Sherlock Holmes: The Final Adventure

The Wyly Theater in the Dallas Arts District

The Wyly Theater in the Dallas Arts District

THE STORY: The world’s greatest detective has seemingly reached the end of his remarkable career when a case presents itself that is too tempting to ignore: The King of Bohemia is about to be blackmailed by a notorious photograph, and the woman at the heart of this crime is the famous opera singer, Irene Adler. With his trusted companion, Doctor Watson, at his side, Sherlock Holmes pursues first the case, and then the affections of Miss Adler—and in doing so, marches right into the lair of his longtime adversary, that malevolent genius of crime: Professor Moriarty. In this spirited, fast-moving and thoroughly theatrical adaptation, Steven Dietz presents Holmes at the height of his powers—surrounded by all the elements that fans of his exploits have come to expect: danger, intrigue, wit, humor and surprise. “The game is afoot, Watson—and it is a dangerous one!”

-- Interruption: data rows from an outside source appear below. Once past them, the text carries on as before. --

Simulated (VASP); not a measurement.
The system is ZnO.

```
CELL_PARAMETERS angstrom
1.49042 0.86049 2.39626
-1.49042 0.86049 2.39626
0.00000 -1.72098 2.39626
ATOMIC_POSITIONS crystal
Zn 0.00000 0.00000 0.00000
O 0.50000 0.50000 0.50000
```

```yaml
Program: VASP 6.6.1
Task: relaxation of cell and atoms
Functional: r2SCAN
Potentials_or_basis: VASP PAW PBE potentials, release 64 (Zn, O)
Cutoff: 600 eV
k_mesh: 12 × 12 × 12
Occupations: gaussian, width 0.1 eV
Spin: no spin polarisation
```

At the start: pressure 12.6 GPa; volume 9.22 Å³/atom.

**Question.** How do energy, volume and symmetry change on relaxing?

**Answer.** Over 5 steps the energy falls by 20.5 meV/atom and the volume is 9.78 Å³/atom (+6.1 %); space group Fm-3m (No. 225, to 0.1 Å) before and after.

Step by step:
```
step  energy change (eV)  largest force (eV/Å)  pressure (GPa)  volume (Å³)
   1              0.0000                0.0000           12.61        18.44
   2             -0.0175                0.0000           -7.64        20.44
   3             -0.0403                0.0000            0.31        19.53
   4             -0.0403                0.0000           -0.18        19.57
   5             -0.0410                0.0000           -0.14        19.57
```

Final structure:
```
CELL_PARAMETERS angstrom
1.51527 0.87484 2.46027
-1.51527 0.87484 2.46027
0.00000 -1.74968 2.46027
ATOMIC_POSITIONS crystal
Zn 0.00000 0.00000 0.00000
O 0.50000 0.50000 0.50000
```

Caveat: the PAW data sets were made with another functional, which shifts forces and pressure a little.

As I have said before, I remember watching the enormous Borg Cube of the Wyly Theater going up in the shiny new Dallas Arts District and thinking, “What a cool place! Such a shame I’ll never be able to afford to go to a play there.”

The Wyly Theater.

The Wyly Theater.

I was wrong. By judicious actions and careful attention to the Internet – I have been able to find a series of bargains and go to a play down at the Wyly on a fairly regular basis. My most reliable source for affordable seats is the Dallas Theater Center’s Pay What You Can performances. As each play opens, the first performance is open to anyone and the price is what you think you can afford. I guess one way to look at it is that it’s a bargain admission to what really is a final dress rehearsal – but I have really enjoyed all the performances I’ve seen.

This time around it was Sherlock Holmes: The Final Adventure. I logged in exactly at ten – when the tickets went on sale – and I’m glad I did. The show sold out in eight minutes. I managed to snag tickets for myself and a couple friends from my writing group.

The play was a lot of fun. It was nice to see a straight play – nothing special (although the moving sets were ingenious and effective) except a handful of actors standing out there delivering the classic Arthur Conan Doyle lines.

I won’t give away any secrets – although this isn’t so much a whodunit as much as it is a chess game between Holmes and his greatest enemy, Moriarty. The play is faithful, with a little bit of updating (a modern love story, a very strong female character, and an emphasis on Holmes’ drug use) to make it engaging to a 21st century audience, but it keeps the quaint style and innocent entertainment.

Opening night, there were a few hiccups. The opening was delayed by a few minutes with sound board problems, but the crowd entertained itself with the start of a wave. But all was forgiven and a lot of smiles came out at the end.

Now, the next play at the Wyly is Le Mis. I’ll have to have fast fingers, I’m sure it’ll sell out even faster.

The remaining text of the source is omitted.